Category Archives: Books

The Music Business is a Cruel and Shallow Money Trench

“The music business is a cruel and shallow money trench, a long plastic hallway where thieves and pimps run free, and good men die like dogs. There’s also a negative side.”

Hunter S Thompson MusicBiz Quote

One of the best and most misused ‘quotes’ about the music industry, allegedly from Hunter S Thompson’s book “Generation of Swine: Tales of Shame and Degradation in the ’80s”

But David Emery at About.com dug around and sourced the correct quote from the book here:

Hunter-S-Thompson-TV Biz Quote

“The TV business is uglier than most things. It is normally perceived as some kind of cruel and shallow money trench through the heart of the journalism industry, a long plastic hallway where thieves and pimps run free and good men die like dogs, for no good reason.”

Thanks David.

Further Reading

Thieves and Pimps (HST Books)

“Where Thieves and Pimps Run Free” (About.com)

Generation of Swine (Google Books)

99th Floor Elevators vs. The Beatles

Moving on from my first national pop hit, ‘Hooked’ (as the 99th Floor Elevators) we struggled to come up with a follow up that PWL were happy with, then we finally finished ‘I’ll Be There’ which actually crawled onto the BBC Radio 1 playlist.

Anyway, recently I was browsing through some news archives and stumbled across a piece from the mid 90s in the Independent about how the Beatles had been ‘banned’ from the BBC Radio 1 playlist.

Radio 1 refuses to play `boring’ Beatles

Beatles-vs-99th-Floor-Eleva

Their John Lennon penned single, ‘Real Love’ , only the second Fab Four single since their split in 1970, despite entering the mid week charts in the top ten, had been left off the playlist to make way for “less established chart names” such as Goldie, Gat Decor and the 99th Floor Elevators.

Paul McCartney went on to say “The Beatles don’t need our new single to be a hit. Its not as if our careers depended on it” Too true of course but still a grin of self satisfaction that something you wrote had a hand in ‘banishing’ the Beatles from the national radio playlist!

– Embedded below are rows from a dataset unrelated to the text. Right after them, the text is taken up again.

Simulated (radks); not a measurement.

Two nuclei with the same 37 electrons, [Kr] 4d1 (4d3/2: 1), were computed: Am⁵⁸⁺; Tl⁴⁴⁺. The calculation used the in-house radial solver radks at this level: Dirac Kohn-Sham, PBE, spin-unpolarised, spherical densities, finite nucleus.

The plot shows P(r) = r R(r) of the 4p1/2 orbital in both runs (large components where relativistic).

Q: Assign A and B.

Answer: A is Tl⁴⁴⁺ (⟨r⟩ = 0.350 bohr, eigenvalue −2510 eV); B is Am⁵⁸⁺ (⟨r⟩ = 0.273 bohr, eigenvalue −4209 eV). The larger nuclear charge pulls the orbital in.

The story even made it into the Keith Badman book ‘The Beatles Off The Record Volume 2: The Dream Is Over (Beatles Off the Record)

Download 99th Floor Elevators Torrent Sampler here

More info: Torrent Distribution Experiment

The Best Music Biz Book You’ve Never Heard Of

Sometimes when I’m looking around for inspiration for a post I’ll start researching one then wander off into a completely new subject matter all together. I began the weekend writing a piece on physical music distribution tips and ended up stumbling onto the KLF (again) via a 2007 link on Metafilter.

The Manual

* “Be ready to ride the big dipper of the mixed metaphor. Be ready to dip your hands in the lucky bag of life, gather the storm clouds of fantasy and anoint your own genius. ”

That reminded me of when I first discovered the book ‘The Manual (How To Have A Number One The Easy Way)‘ . It was the early 90s (though the book originally appeared in 1988) and I’d been stumbling around as lead singer of the Fruit Eating Bears (not the 70s punk band of the same name) travelling from one disastrous gig to the next for a while and it was getting boring.

* “All bands end in tantrums, tears and bitter acrimony. So if in a band, quit. Get out. Now. That said, it can be very helpful to have a partner, someone who you an bounce ideas off and vice versa. Any more than two of you and actions develop and you may as well be in politics.”

I’d happened across ‘the Manual’ at the local library (pre-Google!) and was fascinated by the straightforward and easy to understand instructions on how to have a hit record. I quit the band after one more drunken gig and fled to London from South Yorkshire and decided to pursue a ‘career’ in dance music.

The appeal of getting involved with dance music was mainly due to the fact that you didn’t have to learn to play an instrument first, and you could steal all the best ideas using samples from other records. Brilliant.

* “If you are already a musician stop playing your instrument. Even better, sell the junk. It will become clearer later on but just take our word for it for the time being. Sitting around tinkering with the Portastudio or musical gear (either ancient or modern) just complicates and distracts you from the main objective.”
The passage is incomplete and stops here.